When Michael Luttrell and Samantha Cucco married in 1992, they signed an agreement that if they divorced, Luttrell would provide support payments to Cucco until one of them died, or Cucco remarried or cohabited with someone else. Cucco, now in a relationship with another woman she is living with, says that doesn’t count as “cohabiting,” and the debate over how that word relates to same-sex couples went to the highest court in Virginia.
The statute at play in Luttrell and Cucco’s agreement states that a court can end the support payments when they have
…evidence that the spouse receiving support has been habitually cohabiting with another person in a relationship analogous to a marriage for one year or more
and Virginia case law defines “cohabiting” as living ” in the same house as married persons live together, or in the manner of husband and wife,” and also as “a man and woman liv[ing] continuously, or with some permanency, mutually assuming duties and obligations” similar to marriage. Because the cases using those definitions referred to male-female relationships, the lower courts ruled that they didn’t apply to Cucco’s situation and held that Luttrell had to continue making support payments.

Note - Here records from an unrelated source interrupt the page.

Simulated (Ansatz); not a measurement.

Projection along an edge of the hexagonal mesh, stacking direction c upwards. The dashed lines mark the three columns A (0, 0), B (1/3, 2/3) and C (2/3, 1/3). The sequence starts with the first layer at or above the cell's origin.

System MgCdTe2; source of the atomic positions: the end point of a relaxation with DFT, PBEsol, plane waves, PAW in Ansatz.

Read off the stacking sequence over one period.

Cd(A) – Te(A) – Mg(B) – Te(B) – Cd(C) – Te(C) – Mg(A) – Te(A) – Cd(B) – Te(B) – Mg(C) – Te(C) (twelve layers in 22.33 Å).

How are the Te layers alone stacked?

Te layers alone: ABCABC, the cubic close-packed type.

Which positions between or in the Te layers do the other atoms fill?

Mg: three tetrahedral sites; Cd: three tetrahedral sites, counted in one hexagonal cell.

The Virginia Court of Appeals felt differently, saying that the statute was intentionally gender-neutral, because an early draft of the law specified cohabitation between a man and a woman, and that language had been removed. The court also said that applying different standards to same-sex and opposite-sex relationships could not have been the law’s intention.
The ACLU of Virginia represented Mr. Luttrell in the case. In a statement, Gail Deady, a legal fellow at the ACLU, said, “The court made the correct ruling in this case, which is to recognize that all laws regarding marriage must be applied equally regardless of the gender of the individuals involved.”